Justin,

Indeed, cutting new territory is always interesting. As for the code,

https://github.com/aeppert/test_file_analyzer


File I am using for this case:
https://www.bro.org/static/exchange-2013/faf-exercise.pcap

`bro -C -r faf-exercise.pcap` after building and installing the plugin.

My suspicion is it’s either unbelievably trivial and I keep missing it because I am the only one staring at it, or it’s a rather deep rabbit hole. 

Aaron

On October 12, 2017 at 5:35:15 PM, Azoff, Justin S (jazoff@illinois.edu) wrote:


> On Oct 12, 2017, at 5:21 PM, Aaron Eppert <aaron.eppert@packetsled.com> wrote:
>
> I crafted a custom file analysis plugin that attaches to specific MIME types via file_sniff and fires an appropriate event once processing has been completed.
>
> I had to jump through a few hoops to make a file analysis plugin, first, but those were cleared and everything runs and loads appropriately there (bro -NN verified.) My test regime is very straight forward, I have several PCAPs cooked up that contain simple HTTP file GETs (that extract otherwise properly and do not exhibit missing_bytes) and I am running them via `bro -C -r <>.pcap`. My issue comes with utter and complete inconsistency with execution - it is, effectively, a coin flip, with zero changes.
>
> When I have dumped the buffers being processed, as my file analysis plugin has a secondary verification to make sure the data passed is appropriate - which is confusing, as the mime type fires correct, which seems to indicate a bug somewhere in the data path - the correct execution, clearly has the proper data in it. The invalid executions, again changing nothing other than a subsequent execution, shows a buffer of what appears to be completely random data.
>
>

That sounds a lot like an uninitialized buffer somewhere. I wonder if you compile bro and your plugin with -fsanitize=address if you will trigger something with that.

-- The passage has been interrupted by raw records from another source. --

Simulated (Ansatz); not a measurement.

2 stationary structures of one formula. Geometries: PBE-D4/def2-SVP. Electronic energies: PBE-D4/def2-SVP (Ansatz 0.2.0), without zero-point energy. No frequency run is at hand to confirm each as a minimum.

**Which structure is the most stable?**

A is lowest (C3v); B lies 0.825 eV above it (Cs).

> I currently cannot supply the file analysis plugin for inspection, but would very much appreciate insight in how to find the root cause. It very much seems to be upstream. If I run the analysis portion of the plugin as a free standing executable outside of Bro against the data transferred via HTTP, everything works perfect and the structures are filled accordingly.


If you are seeing what looks like random data in your plugin you should be able to reproduce this behavior by having a file analysis plugin that just dumps out the buffers to stdout (as hex?). Can you rip out all the custom logic in your plugin leaving something that just dumps the buffers as-is? That should leave you with just the hello world of file analysis plugins. If that shows the problem we should be able to figure out where it is coming from.

I don't think file analysis is inherently broken somewhere, otherwise the bro test suite would fail. I think this would have to point to something unique about your plugin. I think you are the first person to build an out of tree file analysis plugin, so there may be an issue with the bro<->plugin interface for file analsys itself. If that is the case, extracting something like the built in md5 analysis plugin to an external plugin and calling it 'mymd5' would show the same problems.

> I saw BIT-1832, and there could be similar root causes in there, but I have not had time to investigate otherwise. The issues I am raising, again, are command line replay via command line, not even “live” network traffic or tcpreplay over a NIC/dummy interface.

That does sound similar, but I'm not sure if they were seeing different results on the same pcap on different runs.


Justin Azoff